Professors Bell, Rutledge, van den Heever, Eric Maloney and their research groups all contributed to PISTON, which set sail for the first time in August 2018.
Gauging pollution’s effects
With increasing air pollution and agricultural and deforestation fires generating aerosol particles that alter clouds, it is important to understand how those particles are influencing weather and ultimately climate, in the region and around the world. Filipinos have anecdotally observed a decrease in annual precipitation in recent decades, suggesting that a shift as a result of enhanced particle loading already is underway.

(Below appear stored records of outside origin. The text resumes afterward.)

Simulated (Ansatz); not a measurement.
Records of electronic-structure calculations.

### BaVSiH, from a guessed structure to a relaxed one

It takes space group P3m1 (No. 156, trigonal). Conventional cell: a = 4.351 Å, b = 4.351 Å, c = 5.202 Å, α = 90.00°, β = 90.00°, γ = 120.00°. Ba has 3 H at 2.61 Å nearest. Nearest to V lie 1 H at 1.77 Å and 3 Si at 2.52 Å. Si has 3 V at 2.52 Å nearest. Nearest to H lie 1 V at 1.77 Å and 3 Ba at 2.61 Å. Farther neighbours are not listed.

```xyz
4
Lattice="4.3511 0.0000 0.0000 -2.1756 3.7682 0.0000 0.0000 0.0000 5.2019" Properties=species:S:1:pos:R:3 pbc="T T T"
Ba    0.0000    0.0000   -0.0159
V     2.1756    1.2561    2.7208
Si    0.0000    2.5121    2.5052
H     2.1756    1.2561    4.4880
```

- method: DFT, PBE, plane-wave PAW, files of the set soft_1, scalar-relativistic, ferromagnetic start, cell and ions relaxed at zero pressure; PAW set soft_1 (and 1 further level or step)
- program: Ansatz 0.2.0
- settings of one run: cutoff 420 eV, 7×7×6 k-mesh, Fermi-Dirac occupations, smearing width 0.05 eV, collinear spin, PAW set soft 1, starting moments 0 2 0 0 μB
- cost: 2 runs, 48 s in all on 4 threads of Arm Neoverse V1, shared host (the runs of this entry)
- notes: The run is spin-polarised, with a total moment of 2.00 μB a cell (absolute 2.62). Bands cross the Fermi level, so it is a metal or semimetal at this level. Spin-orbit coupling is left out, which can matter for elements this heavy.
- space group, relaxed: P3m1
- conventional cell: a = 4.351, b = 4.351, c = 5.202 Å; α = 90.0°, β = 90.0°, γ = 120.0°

“Do more polluted environments produce populations of raindrops below cloud base that have a greater number of larger raindrops than those in cleaner environments?” van den Heever said. “Our numerical model, RAMS, as well as several other numerical models, suggest this is the case, and we need observations to evaluate this process. This process has important implications for surface precipitation rates as well as evaporation rates, and hence tropical cold pools.”
NASA, the U.S. Naval Research Laboratory (NRL), and the Manila Observatory worked closely to launch the NASA-funded CAMP2Ex. The CSU Department of Atmospheric Science continues to collaborate with scientists from NRL and the Manila Observatory, and plans to host visits from Observatory students next year. PISTON was funded by the U.S. Office of Naval Research.